Tuesday, July 25, 2017

A Ransom Not a Negotiation

This week, the Senate is voting on yet another round of 'healthcare reform.' I have a lot of trouble calling it healthcare. This is our third round of negotiations. I also have trouble calling them negotiations. I have a lifetime of experience with negotiations.

My son Nick went through a phase of negotiating absolutely everything. The garbage needs to go out? He would agree to take it outside if I brought it to the bottom of the stairs. His laundry basket was full? He'd bring me his hamper and put in the clothes if I would add detergent, start the washer, then put them into the dryer when they were done. It was exhausting, worse than shutting up and doing the whole job on my own. That wouldn't teach my son a thing.

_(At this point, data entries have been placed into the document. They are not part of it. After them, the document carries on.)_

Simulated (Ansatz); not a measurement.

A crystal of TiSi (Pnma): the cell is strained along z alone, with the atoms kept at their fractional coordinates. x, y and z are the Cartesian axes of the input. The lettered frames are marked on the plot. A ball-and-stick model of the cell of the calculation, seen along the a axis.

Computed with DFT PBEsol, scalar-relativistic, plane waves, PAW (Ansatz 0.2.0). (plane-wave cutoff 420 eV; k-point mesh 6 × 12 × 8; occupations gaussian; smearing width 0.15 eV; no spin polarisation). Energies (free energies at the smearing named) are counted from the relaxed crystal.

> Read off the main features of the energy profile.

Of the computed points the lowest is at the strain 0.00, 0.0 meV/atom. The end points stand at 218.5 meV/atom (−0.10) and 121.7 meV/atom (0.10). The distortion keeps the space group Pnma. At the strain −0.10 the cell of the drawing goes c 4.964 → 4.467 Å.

But Nick was tenacious. He was born to negotiate.

Eventually, I began a tactic of reverse negotiations whenever I needed him to help around the house: if he was only willing to take the garbage half way to the can in the garage, I would only half cook his dinner. Then, as he continued to negotiate, I would decrease instead of increase my contribution to the plan. A third of dinner, meat and vegetables only, no macaroni and cheese, no bread, no fruit. Nick could cook his own macaroni and cheese and eat an apple if he was still hungry afterward. Plus, he would have to do dishes too. He wants to continue to argue? Okay, now we're down to vegetables alone. He could grill his own damned burger.

And Nick could keep going. Only thirteen and he was an absolute pro. I'm telling you, it turned something inside me.

At some point, I told him, I no longer wanted to negotiate. He needed to contribute or I would turn off the television and take the remote controls with me wherever I was going. I intended to take the power cables to his video games as well. Did he want me to go to my quilt meeting and bring the remotes and power cables with me? I packed them into my quilt bag. Nick could begin to earn them back when I got home.

That got action. The garbage went all the way to the bin in the garage. That reverse method of negotiation also gave me a surly teenager.

I began to wonder if those negotiations were unfair. "You're really mean," he told me, more than once. It's in a kid's nature to resist, to wheedle, and to negotiate. I should really have begun my negotiations from a stronger stance, more chores that could be negotiated down to what I wanted in the first place.

I can see that I haven't learned.

At my first job in the corporate world, I had the same problem, only I was on the receiving end of it. My boss asked me to schedule my time for the next design. I added up time for gathering the specifications on the design, for designing the circuit, for refining the circuit, build, then test. I gave him my best estimate in hours and planned a forty hour week to determine the completion date. I figured I came in within ten percent of what would actually happen.

When the overall schedule came back, my part of the schedule had been hacked in half.

I marched into his office and told him I wouldn't be able to complete the job, that all he'd get was a preliminary design, no build and no test if he kept my schedule at half the hours.

At that point that negotiations began. He squeezed and squeezed and squeezed my schedule until I was working nearly the same number of hours I'd originally estimated, but at seventy hours a week and I had to cancel a family trip at Christmas near the end. I only had Christmas day off instead of the usual week offered by the corporation for everyone else.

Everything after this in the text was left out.